Proponents of the power of subliminal messages claim they gain influence or power from the fact that they circumvent the critical functions of the conscious mind, and therefore subliminal suggestions are potentially more powerful than ordinary suggestions. This route to influence or persuasion would be akin to auto-suggestion or hypnosis wherein the subject is encouraged to be (or somehow induced to be) relaxed so that suggestions are directed to deeper (more gullible) parts of the mind; some observers have argued that the unconscious mind is incapable of critical refusal of hypnotic or subliminal suggestions.

However, research findings do not support the conclusion that subliminal suggestions are peculiarly powerful, or even have any effect at all.

Subliminal Messages in Advertising:

A form of subliminal messaging commonly believed to exist involves the insertion of "hidden" messages into movies and TV programs. The concept of "moving pictures" relies on persistence of vision to create the illusion of movement in a series of images projected at 23 to 50 frames per second; the popular theory of subliminal messages usually suggests that subliminal commands can be inserted into this sequence at the rate of perhaps 1 frame in 25 (or roughly 1 frame per second, with a duration of about 1/25 of 1 second). The hidden command in a single frame will flash across the screen so quickly that it is not consciously perceived, but the command will supposedly appeal to the subconscious mind of the viewer, and thus have some measurable effect in terms of behavior.

Another "subliminal" message technique is supposedly to embed into a printed advertisement certain messages or symbols which are subtle and perceived only by the unconscious mind, either to communicate a message or to increase the attention paid to the printed ad. This technique, as with subliminal TV advertising, is not generally regarded as effective.

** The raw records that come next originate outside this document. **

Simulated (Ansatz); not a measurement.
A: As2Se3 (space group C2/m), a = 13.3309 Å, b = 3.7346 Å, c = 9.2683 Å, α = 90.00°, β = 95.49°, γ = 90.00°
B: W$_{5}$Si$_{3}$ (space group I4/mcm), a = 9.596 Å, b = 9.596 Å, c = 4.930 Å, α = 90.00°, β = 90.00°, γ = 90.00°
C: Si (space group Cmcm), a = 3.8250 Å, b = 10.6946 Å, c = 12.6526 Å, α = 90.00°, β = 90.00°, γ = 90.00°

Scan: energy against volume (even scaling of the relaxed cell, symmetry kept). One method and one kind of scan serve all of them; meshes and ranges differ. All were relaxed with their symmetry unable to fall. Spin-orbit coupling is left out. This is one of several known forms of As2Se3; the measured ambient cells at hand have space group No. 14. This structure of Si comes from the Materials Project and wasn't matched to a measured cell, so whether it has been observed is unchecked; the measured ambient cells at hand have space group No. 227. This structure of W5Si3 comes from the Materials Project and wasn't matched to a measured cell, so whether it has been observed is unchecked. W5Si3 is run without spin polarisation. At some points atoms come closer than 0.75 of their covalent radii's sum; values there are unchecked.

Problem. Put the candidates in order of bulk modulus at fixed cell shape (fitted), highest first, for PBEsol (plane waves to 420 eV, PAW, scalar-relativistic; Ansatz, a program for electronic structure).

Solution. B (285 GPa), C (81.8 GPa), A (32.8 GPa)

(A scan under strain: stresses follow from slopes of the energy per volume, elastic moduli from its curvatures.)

As to the question of whether subliminal messages are widely used to influence groups of people e.g. audiences, there is no evidence to suggest that any serious or sustained attempt has been made to use the technology on a mass audience. The widespread reports that arose in 1957 to the effect that customers in a movie theatre in New Jersey had been induced by subliminal messages to consume more popcorn and more Coca-Cola were almost certainly false. The current consensus among marketing professionals is that subliminal advertising is counter-productive. To some this is because they believe it to be ineffective, but to most it is because they realise it would be a public relations disaster if its use were discovered. Many have misgivings about using it in marketing campaigns due to ethical considerations.

During the 2000 U.S. presidential campaign, a television ad campaigning for Republican candidate George W. Bush showed words (and parts thereof) scaling from the foreground to the background on a television screen. When the word BUREAUCRATS flashed on the screen, one frame showed only the last part, RATS. Democrats promptly asked the FCC to look into the matter, but no penalties were ever assessed in the case. The effect this had on the overall presidential race was unclear; the Democrats and Al Gore received ridicule for finding malicious intent in something that could have been a simple mistake; the Republicans received ridicule for the lack of attention to detail and Bush's mispronunciation of "subliminal" (it came out as "subliminable").